Do you have a shit-list you’re avoiding? I’m going to guess you do. It’s that list full of things you want and need to do but they always invite fear and overwhelm into your life. And we all know what happens when these two get invited to the party; they bring along procrastination as their +1 and everything goes downhill faster than a bobsled.
From past experience, we know allowing this trio to co-exist results in an unproductive environment. Despite this knowledge, we continue to create excuses as to why we should put things off today and deal with them “tomorrow.” We tell ourselves we’re too busy. Too inexperienced. Too young. Too old. We tell ourselves we need more money. More information. More education. More time.
The problem with this tactic is that the convenience of tomorrow is always available. And when our excuses lose their standing, we just find another one to use.
If you’re tired of procrastinating and feeling overwhelmed, you need to focus your attention on the ringleader—your fear.
The core purpose of fear is to protect you from feeling physical or emotional pain, to steer you away from dangerous situations and to help you avoid anything that may threaten your well-being.
However, allowing fear to control your actions and decisions doesn’t always reap beneficial results. More often than not, it just slams the door on your untapped potential and steals away your happiness.

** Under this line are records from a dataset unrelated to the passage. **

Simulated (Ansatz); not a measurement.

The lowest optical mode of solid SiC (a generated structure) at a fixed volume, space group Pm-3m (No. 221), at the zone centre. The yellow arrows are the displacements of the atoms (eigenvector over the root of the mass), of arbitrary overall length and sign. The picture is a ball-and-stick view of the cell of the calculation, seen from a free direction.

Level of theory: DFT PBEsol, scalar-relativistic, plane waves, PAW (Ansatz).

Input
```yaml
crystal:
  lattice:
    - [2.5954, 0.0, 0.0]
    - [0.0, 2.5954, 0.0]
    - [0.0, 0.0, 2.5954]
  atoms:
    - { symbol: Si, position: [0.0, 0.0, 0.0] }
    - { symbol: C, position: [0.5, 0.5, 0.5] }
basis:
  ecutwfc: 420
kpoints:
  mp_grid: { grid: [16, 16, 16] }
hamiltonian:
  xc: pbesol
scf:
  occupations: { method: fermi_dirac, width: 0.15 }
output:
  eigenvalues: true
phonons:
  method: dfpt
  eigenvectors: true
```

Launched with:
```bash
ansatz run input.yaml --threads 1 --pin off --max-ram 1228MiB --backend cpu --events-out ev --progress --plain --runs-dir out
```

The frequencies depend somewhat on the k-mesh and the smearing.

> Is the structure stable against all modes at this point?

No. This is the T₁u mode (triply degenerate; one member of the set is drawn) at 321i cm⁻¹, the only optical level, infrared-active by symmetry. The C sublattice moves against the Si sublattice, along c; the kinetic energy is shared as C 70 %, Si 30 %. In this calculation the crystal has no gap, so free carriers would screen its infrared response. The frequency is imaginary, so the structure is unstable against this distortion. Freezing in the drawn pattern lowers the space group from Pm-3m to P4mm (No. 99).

To illustrate my point, here are some examples of how your fear may surface and the negative side effects that follow when you listen to it:
- You have an idea for a new product or service but you fear no one will buy it. You fear it won’t be good enough to warrant the purchase price. You fear people will think it’s a rip-off and declare you an imposter within your industry.
- You want to host a webinar to share your expertise but you fear no one will show up. You fear people will find the webinar boring or useless. You fear you’ll stumble over you words. You fear people will judge your appearance and your personality.
When we rent out this much head space to our fear—in order to protect ourselves—we often react by doing nothing at all. Instead, we file those ideas and dreams into a “one day” folder and shift our focus elsewhere.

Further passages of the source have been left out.